RL: Scoring

The evaluation is composed of:

Automatic evaluation tests the performance of your agent in 5 environments. We run the strategy found by your agent for a given environment n-times and calculate the average sum of rewards collected by it. We then compare this with the teacher's solution (an agent executing the optimal strategy). For each testing environment, if your strategy reaches at least 80% of the teacher's value of the sum of rewards, you earn one point.
Manual evaluation is based on code quality(clean code).

Evaluated Performance	min	max	note
Quality of RL algorithm	0	5	Evaluation of the algorithm by an automatic evaluation system.
Quality of code	0	1	Comments, structure, elegance, cleanliness of code, appropriate naming of variables…

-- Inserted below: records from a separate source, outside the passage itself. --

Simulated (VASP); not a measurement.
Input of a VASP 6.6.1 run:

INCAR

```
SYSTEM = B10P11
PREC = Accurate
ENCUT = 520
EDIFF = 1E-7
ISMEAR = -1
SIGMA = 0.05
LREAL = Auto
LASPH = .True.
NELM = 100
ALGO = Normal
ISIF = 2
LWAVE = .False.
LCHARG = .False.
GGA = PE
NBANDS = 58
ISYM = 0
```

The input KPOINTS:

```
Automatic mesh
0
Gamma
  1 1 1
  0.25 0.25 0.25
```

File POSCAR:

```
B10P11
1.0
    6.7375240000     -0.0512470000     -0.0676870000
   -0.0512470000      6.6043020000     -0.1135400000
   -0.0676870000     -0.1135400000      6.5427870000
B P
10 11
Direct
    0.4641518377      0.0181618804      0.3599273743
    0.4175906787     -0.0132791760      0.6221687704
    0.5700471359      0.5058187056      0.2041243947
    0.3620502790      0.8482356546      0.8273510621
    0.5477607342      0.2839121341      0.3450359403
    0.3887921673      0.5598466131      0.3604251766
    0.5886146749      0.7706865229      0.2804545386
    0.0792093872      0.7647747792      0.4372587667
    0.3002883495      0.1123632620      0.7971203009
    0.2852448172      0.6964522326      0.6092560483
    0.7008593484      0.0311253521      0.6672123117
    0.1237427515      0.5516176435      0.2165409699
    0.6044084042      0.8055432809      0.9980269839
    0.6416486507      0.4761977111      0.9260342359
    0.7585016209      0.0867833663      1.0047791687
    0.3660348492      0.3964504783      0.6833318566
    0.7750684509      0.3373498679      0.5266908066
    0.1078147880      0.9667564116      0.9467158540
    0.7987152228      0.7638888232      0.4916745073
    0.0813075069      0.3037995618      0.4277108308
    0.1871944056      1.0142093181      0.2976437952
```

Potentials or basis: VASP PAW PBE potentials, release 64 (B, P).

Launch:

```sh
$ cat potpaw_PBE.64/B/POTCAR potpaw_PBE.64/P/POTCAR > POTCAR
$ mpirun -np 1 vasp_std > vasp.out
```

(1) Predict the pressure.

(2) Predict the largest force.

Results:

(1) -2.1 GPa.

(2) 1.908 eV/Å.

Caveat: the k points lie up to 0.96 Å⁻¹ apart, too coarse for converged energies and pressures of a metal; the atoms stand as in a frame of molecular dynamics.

Quality of code (1 point):

appropriate comments, or the code is understandable enough that it does not need comments
reasonably long, or rather short methods/functions
variable names (nouns) and function/method names (verbs) help readability and understandability
pieces of code do not repeat (no copy-paste)
reasonable use of memory and processor time
consistent style of code throughout the entire file
clear structure of code (avoid, for example, unpythonic assignment of many variables in one line)
…

You can follow the PEP8 intended for Python. Most editors (certainly PyCharm) themselves point out deficiencies with regard to PEP8. You can also get inspired, for example, here or read about idiomatic Python on medium.